Mathematics is distinguished from the sciences by the freedom it enjoys in choosing basic assumptions from which consequences can be deduced by applying the laws of logic. We call the basic assumptions axioms and the consequent results theorems.
But can things be done the other way around, using theorems to prove axioms? This is a central question of reverse mathematics.
What axioms are the “right”, or the “best”, axioms? Ideally they should be intuitive and instinctive, simple and undoubtedly true. Reverse mathematics seeks the best system of axioms required to prove a set of theorems. Its essence is to “work backwards”, using theorems as a starting point and proving that the axioms follow from them. This implies a logical equivalence.
The programme was initiated by Harvey Friedman of Ohio State University, who was once listed in the Guinness Book of World Records as the world's youngest professor.
The basic axioms for modern mathematics are the Zermelo-Fraenkel axioms and the axiom of choice (the ZFC system), but the solution of some of the great unsolved problems of maths may require something over and above ZFC. Most mathematicians never go beyond these, but Harvey Friedman has done so.
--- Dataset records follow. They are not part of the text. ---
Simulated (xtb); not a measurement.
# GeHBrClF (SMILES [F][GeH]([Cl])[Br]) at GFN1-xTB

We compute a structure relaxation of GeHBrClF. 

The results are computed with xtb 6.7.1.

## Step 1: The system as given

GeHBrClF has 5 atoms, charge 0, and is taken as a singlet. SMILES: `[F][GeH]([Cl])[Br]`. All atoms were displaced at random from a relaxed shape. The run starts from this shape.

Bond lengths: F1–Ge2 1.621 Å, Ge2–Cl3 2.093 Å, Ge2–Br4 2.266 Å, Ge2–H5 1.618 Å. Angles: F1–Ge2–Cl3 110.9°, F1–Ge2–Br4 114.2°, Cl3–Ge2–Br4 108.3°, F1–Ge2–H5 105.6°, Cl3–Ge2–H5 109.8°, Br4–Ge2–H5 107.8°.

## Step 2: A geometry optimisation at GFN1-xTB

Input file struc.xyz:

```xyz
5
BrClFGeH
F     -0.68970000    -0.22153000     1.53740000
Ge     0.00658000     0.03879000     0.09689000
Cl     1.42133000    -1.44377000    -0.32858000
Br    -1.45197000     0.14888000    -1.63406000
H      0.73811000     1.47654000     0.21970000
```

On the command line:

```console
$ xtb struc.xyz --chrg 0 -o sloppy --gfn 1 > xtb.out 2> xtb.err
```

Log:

The foundations of mathematics are concerned with the consistency, unity and structure of mathematics. But for nearly a century these foundations have been known to be less than rock solid. Friedman has been searching for decades for a new theory, one that will introduce “natural” ways for determining the best axioms. His dictum is “when a theorem is proved from the right axioms, the axioms can be proved from the theorem”.
The starting point for reverse maths is a base theory – a core axiom system – that is strong enough to state the theorems of interest, but not strong enough to prove them. The goal is then to determine the best axiom system needed to prove these theorems. As an example, we could take Euclid’s first four axioms as the base, omitting the fifth, the parallel postulate.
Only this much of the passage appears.